By Paul Freeman [2007 Interview]

Jesse Colin Young may not perform as often as he once did, but his voice is as glorious as ever and his songs still touch a responsive chord. Audiences still warm to the positive glow of Young's music.

"We might only do 20 shows a year now," Young says. "So that keeps each show really special to me."

The Bay Area has always been special to Young. He lived for many years in Marin County, until a forest fire razed his Point Reyes property in 1995. He and his family moved into their second home, in Hawaii. Last year, they relocated to South Carolina, his wife's home state.

However, Young maintains an organic Kona coffee farm in the islands and expects a bumper crop. "Last year, we had to do a severe pruning, because I let the trees get too big. I'm from Queens, New York, where there's only one tree on the sidewalk, with a little fence around it," he said. "To keep the dogs from..."

Young's mother was a violinist and, in Queens, the family used to gather around the piano in the evening and sing.

After being ejected from prep school in his teens, Young discovered the lure of the blues. He admired the earthy songs of John Lee Hooker and Muddy Waters.

At 20, Young, accompanying himself on guitar, recorded his first album, "Soul of a City Boy." On his second record, "Young Blood," supporting musicians included John Sebastian.

Later hooking up with guitarist Jerry Corbitt, keyboardist/guitarist Lowell "Banana" Levinger and drummer Joe Bauer, Young formed the Youngbloods. In 1969, the band vaulted to the top of the charts with their anthem of peace and brotherhood, "Get Together." Young's compositions "Sunlight" and "Darkness, Darkness" also earned hit status.

In the '70s, Young released a series of acclaimed, highly successful solo albums.

After the fire, Young took time off from performing. Then, in Hawaii, he became fascinated with the slack key guitar and toured with his grown sons, one a drummer, the other a bass player.

His current band includes Young's wife Connie, a classically trained violinist. "It works beautifully," he says. "Something new for me, to have a violin. And new for her, to not be reading music, to just be pouring it out of her head and her heart."

The band has an identity all its own. "That's why I call it Celtic Mambo. The violin takes it in a Celtic direction. When you hear 'Darkness, Darkness' with a fiddle, it sounds like it could have been written in Scotland in 1800. Then Louis [Pinault], our drummer, plays congas, which can take it in a real mambo direction.

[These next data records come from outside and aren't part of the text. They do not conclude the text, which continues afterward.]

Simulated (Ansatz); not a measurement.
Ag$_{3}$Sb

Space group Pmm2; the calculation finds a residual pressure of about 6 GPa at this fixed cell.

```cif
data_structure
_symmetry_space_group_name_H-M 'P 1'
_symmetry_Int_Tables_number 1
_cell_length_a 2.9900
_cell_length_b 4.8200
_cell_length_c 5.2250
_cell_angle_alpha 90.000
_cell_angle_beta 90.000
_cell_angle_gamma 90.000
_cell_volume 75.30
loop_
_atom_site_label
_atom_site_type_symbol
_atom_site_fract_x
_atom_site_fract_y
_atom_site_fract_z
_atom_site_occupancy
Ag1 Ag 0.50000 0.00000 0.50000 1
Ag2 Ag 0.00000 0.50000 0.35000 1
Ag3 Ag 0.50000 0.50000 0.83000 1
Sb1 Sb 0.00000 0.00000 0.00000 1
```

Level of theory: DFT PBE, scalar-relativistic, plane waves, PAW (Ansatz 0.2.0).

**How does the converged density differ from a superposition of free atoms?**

"There is that mambo/samba influence in my music, from when I was young," he said.

Young was also influenced by the movie "Black Orpheus," and its soundtrack composed by Luiz Bonfa, as well as the quintessential samba record, "Getz/Gilberto."

"I wonder how many tens of thousands of musicians are still in love with the samba, from hearing that one album," Young said. "I'm certainly one of them."

Young's set includes several new songs, as well as such timeless classics as "Song for Juli" and "Light Shine."

Even hits, in the new band setting, sound fresh. "We have to keep the old man interested. If you're open to it, things happen. Connie and I have been together 20 years and we're just now exploring playing music together professionally."

Young grew to prominence in the '60s, when an entire generation was exploring new musical forms, as well as new social and political ideas. "That was a special, unusual time when millions of people around the world were dreaming the same dream."

Always one to give back to the community, Young has been involved in many worthy causes, including The Dream Foundation and No Nukes. His "The Peace Song" is included on "Take Me Home -- A Sampler of American Artists for Peace."

Though his music is ageless, Young says his activism isn't as active as it used to be. "I've slowed down. When I meet young people, I say, 'I'm fading in the energy department. Y'all have to look at what's going on in the world, get excited about something and raise hell about it, because you've got the energy to burn.' ... I did," he said.

Fans are thankful that Young continues to occasionally muster the energy to perform. "It's just something I need to do once in a while. I don't need to do it a lot. But it's one of the ways I contribute to the world at large. You certainly wouldn't want me to fix your car, if you were stranded," he chuckled.